In the area of civil disputes, there is a better form of
dispute resolution. Litigation is a contest of claims to
legal rights and interests within a regulated and formal
environment. It is a contest of wills under the law.
Adversarial justice, however quick and efficient, invariably
leaves in its wake losers and perhaps some degree of
animosity. It is a zero-sum game which, absent a compromise
before judgment, leaves no feasible way to save face.

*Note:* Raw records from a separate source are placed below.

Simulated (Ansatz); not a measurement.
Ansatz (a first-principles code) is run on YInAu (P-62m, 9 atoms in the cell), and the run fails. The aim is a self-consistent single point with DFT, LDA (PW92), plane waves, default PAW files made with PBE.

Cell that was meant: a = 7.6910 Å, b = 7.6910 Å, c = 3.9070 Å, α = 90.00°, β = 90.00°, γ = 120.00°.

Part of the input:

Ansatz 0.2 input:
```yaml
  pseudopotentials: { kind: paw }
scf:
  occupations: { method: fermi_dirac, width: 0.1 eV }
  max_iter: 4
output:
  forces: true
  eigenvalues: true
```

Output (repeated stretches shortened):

Litigation, by its nature, affects harmonious social
relationships. We should therefore encourage our citizens to
resolve their domestic, social and even financial disputes
amicably. In the past when there were fewer local lawyers,
many trade disputes among local merchants were settled
through mediation by their clan associations. Mediation is
part of Asian tradition and culture.
Arbitration is a preferable alternative to litigation in
cases where the parties want confidentiality and where the
arbitral award has a greater reach in enforcement than a
court judgment. But otherwise, it has become, especially in
commercial arbitrations, litigation in private.
Mediation has all the virtues absent in litigation and
arbitration. The process, to succeed, requires some give and
take by both parties, whatever they believe their legal
rights may be. But, as a mediated settlement is the result
of the voluntary agreement of each party, it can only come
about if each party believes that he has gained something
from it. Both can come out of it with a sense of personal
satisfaction.
Litigation should therefore be the last and not the first
resort to resolving legal disputes. Since July 1994 the
Subordinate Courts have instituted a form of dispute
resolution akin to mediation with great success. Up to
October 1995, out of 1279 cases, 1052 (82%) cases were
settled through mediation, leaving 12% pending and only 6%
which went for trial. The same efforts made in 1994 in the
High Court have met with less success: 15% for civil suits,
49% for contested divorces and 38% for divorce ancillary
matters. These figures are encouraging in themselves.
Further analysis can demonstrate why the success rate for
disputes in the Subordinate Courts is much higher than for
disputes in the High Court. In any event, more can be done
to use mediation as the first line of prevention of
litigation, especially in family disputes.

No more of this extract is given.